That’s weird to think of myself as unhealthy and I don’t even know if I should classify myself as that, I don’t think I like this talk anymore, ahhaha shit!
hey you started it!
in any case, good luck, opening up that can of worms is not always fun…
Boy do I know where your coming from. I do finally realize that my childhood is what made me the crazy fucked up adult I am. Its been a long process trying to heal and get my issues dealt with. And as you start to peel through the layer, there is stuff there you didnt even realized effected the way you do things. Seriously. And as the layers feel never ending, as you go through each one you really do start to feel more whole. At least I have. I think its awesome you are ready to face these things, and heal.
I am glad to see your not holding your mother to it, she did what she could. Was it the best? Probably not. Could she of done better? Maybe so. Did she love you? Although it might have not felt like it, she most defintely did. Whats important now is that we or you are learning from what she did. What is in the past is in the past. Life is to short to hold onto anger. Once you forgive her for what she has done, and really just feel sad about it and for her, you can start your healing process. And your exactly at that point. Going through all those things as a child, and now trying to make sense of ourselves as an adult…that is what makes us what we are today. All the good, bad, and ugly – theres always a learning and growing experience in all of it.
If you ever need to talk to someone, Im here. As I get to know you better, I realize we have a lot in common.
P.S. Nice song choice. My Brother in laws brother use to be in Sponge back in the day 🙂
i don’t want to start an e-war on my friends blog so i will just respectfully disagree with that entire post and also suggest that his wife is “here” to talk to
I thought I was logged in when I posted that comment, so you know Vince its me.
To anonymous, Everyones experiences differ, so everyone has a different point of view. As well as everyone has a right to their own opinion. And his wife is as close of a friend to me as him, so of course I assume he is talking to her. Nothing wrong in having have many avenues to confide in, especially when you grew up with the similar childhoods.
With my wife I know I can talk to her about anything at all and there’s never been a time when she’s made me feel like a idiot for bringing things up, it’s all about timing. It’s sad to me that I’ve missed out on that aspect of her for so many years but really it’s one of the biggest, if not THE biggest, improvement I have enjoyed during these past months, just being able to talk to her and really enjoy it.
Yesterday I was reading online about dealing with jealousy, anger, depression and the like and the thing that stuck out to me is not only the fact that I could relate on so many levels, it’s like the advice was written directly about me, but also the fact that there are many methods in dealing with various issues. Some of them seemed really long and tedious while others appeared to be simple little changes we make.

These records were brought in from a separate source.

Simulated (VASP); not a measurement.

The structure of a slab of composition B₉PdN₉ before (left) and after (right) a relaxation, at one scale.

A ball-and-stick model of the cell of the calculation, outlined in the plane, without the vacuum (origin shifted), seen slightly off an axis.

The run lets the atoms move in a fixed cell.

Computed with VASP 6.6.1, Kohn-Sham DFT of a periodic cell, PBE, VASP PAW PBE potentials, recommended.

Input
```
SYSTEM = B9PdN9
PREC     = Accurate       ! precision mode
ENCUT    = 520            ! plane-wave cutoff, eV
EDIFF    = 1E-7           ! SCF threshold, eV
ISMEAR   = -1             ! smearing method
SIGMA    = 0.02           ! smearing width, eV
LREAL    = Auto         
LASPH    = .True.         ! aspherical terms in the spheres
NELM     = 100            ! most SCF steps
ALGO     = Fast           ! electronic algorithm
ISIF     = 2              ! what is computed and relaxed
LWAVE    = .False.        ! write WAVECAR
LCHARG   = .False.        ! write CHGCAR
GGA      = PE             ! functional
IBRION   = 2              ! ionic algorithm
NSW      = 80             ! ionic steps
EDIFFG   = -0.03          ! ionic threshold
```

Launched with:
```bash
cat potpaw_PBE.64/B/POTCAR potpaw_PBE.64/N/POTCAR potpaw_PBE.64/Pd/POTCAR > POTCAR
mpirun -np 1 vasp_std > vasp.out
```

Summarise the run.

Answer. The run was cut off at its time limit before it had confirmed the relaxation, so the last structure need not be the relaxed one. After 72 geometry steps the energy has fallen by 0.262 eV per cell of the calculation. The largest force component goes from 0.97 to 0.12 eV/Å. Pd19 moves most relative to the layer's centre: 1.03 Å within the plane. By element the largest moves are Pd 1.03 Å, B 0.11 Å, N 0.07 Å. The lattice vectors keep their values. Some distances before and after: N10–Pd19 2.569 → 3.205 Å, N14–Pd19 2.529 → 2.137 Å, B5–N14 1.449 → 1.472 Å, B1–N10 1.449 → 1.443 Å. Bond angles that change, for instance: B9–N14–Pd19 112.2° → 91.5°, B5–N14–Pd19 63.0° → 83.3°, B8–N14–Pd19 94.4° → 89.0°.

Either way I appreciate ALL my friends, as few as they may be, and want nothing more than to have people to reach out to who will just listen and I want to offer the same. In my opinion that’s an important aspect of friendship and you should be able to reach out. On the other hand we all have our own problems and sometimes it’s overwhelming enough dealing with them let alone the thought of taking on another’s. And you know what? that’s alright too.
I think we can all agree that not everyone deals with issues in the same way, some do it right and some do it wrong, but that’s why I choose to seek out a professional because it’s worth it to me to handle this properly.